But sometimes, perhaps most of the time, we are not able to entirely transform things in this way and it can hurt us badly. Worse, sometimes we may even internalize other’s false narratives that we are the problem and start thinking we are such a terrible person, terrible bodhisattva, etc., thinking we are the one who needs to do all the changing and others are perfect. In essence, people gaslight us and we assent to that, thinking we really are so bad and that we are the source of the problems, etc.

Sure, if we are making mistakes, we should admit them and change. No doubt. But that doesn’t mean we need to accept everybody’s false accusation against us as true. Accepting defeat does not mean accepting false accusations as true. There is absolutely nothing wrong with our protecting ourselves and our own mind by rejecting their false accusations as true and refusing to play the role of the scapegoat.

But even if we are able to transform everything, it seems to me our compassion compels us to – even forcefully if necessary – also reject these false accusations and being made the scapegoat with others. It doesn’t help them to allow them to falsely accuse us and scapegoat us. Indeed, it gives them a pass on their own wrong behavior and enables them to evade their conventional responsibilities in the situation.

While it is our karma to be falsely accused and everything is just a karmic manifestation of our mind, conventionally speaking – according to normal worldly conventions – sometimes we AREN’T the problem, even if everybody in the situation sees us that way. We are being falsely accused. We are being unjustly scapegoated. Assenting to these things lends credence and credibility to what is in fact relationship dysfunction.

Overcoming ordinary conceptions means to stop assenting to ordinary appearance. Just because things may appear to exist in a certain way doesn’t mean they in fact exist in that way. In exactly the same way, assenting to false accusations or assuming the role of scapegoat in situations helps nobody. It is a form of voluntarily assenting to ordinary conceptions. It keeps the relationship dysfunction going.

Pushing back on these false accusations and refusing to continue to play the role of scapegoat will definitely create turbulance in our relationships. People are used to blaming us, it’s convenient for them to do so. But it certainly doesn’t help them because they never then assume responsibility for their own actions, their own lives, and their own experiences. It also enables them to create all sorts of negative karma for themselves. It makes them feel justified in their anger towards us.

It’s worth recalling the negative karmic consequences of being angry with a bodhisattva. While we may not be a bodhisattva yet in the sense of having generated spontaneous bodhichitta, we are a baby bodhisattva, a similitude of a bodhisattva, we are striving to become a Buddha for the benefit of all. Harming us, being angry at us, disrespecting us, falsely accusing us, scapegoating us, etc., creates terrible karma for them. Allowing them to do these things towards us allows them to create such karma for themselves. Where is the compassion in that? Who does that help?

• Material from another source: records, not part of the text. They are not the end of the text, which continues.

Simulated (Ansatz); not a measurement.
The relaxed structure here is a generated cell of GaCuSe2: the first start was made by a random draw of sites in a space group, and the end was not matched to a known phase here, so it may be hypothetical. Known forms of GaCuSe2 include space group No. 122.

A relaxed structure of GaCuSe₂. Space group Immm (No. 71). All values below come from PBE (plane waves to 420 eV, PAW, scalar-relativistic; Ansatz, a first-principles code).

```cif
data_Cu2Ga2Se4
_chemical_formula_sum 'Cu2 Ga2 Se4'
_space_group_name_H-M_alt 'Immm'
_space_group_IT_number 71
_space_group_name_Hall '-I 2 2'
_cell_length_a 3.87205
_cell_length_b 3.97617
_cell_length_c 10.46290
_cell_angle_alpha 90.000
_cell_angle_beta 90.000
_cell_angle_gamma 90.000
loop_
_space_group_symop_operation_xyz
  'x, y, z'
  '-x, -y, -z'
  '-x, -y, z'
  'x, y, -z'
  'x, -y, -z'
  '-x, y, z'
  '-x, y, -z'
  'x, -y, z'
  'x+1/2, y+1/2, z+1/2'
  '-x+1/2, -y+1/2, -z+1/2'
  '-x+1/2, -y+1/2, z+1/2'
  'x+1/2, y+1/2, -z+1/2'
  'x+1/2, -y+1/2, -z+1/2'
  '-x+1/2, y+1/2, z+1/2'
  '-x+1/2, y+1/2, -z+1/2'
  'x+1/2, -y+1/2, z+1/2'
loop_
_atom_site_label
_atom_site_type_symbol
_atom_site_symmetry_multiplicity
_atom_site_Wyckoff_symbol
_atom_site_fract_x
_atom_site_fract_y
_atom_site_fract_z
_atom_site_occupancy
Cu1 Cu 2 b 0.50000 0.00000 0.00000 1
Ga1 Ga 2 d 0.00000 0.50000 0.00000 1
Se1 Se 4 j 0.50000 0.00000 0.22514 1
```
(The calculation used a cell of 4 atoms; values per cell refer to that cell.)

So yes, while we accept false accusations and scapegoating as purification of our negative karma and yes we don’t retaliate, conventionally our wisdom and compassion compels us to push back against them and refuse to assent to them. We can admit our mistakes and change where their accusations are justified, but we are under no obligation to do so where they are not. There is nothing selfish about protecting ourselves from internalizing their false narratives. Indeed, it is an act of compassion to not. Our refusal to do so will create waves in the short-run, but it will create accountability and healthy relationships in the long-run. We always play the long-game.

It is possible that people will end their relationships with us if we no longer play the role of scapegoat. So be it. That relationship isn’t actually helping them anyways. It is “compassion” and “cherishing others” without any wisdom. And if we are not actually able to fully transform their narratives into the path, then we are also protecting ourselves from internalizing their false accusations and developing self-loathing and misplaced guilt. And who knows, perhaps our refusal to accept their false accusations or play the role of scapegoat will eventually help them wake up to what they are doing and they stop.

Abandoning Doormat Dharma is a vast and important practice. Rejecting false accusations (while accepting them as purification) is a critical part of Venerable Geshe-la’s example, one we need to fearlessly and confidently adopt.

The Art of Helping Others by Not Helping

We all know the saying “give someone a fish and you feed them for a day, teach them to fish and you feed them for life.” In popular culture, this is often frankly used as an excuse to NOT help people, and we almost never actually teach them to fish either! The retort of course is “do both.” Give them fish while you are teaching them how to do so. While in theory, this makes sense, practically many complications arise based upon how the other person responds to our approach.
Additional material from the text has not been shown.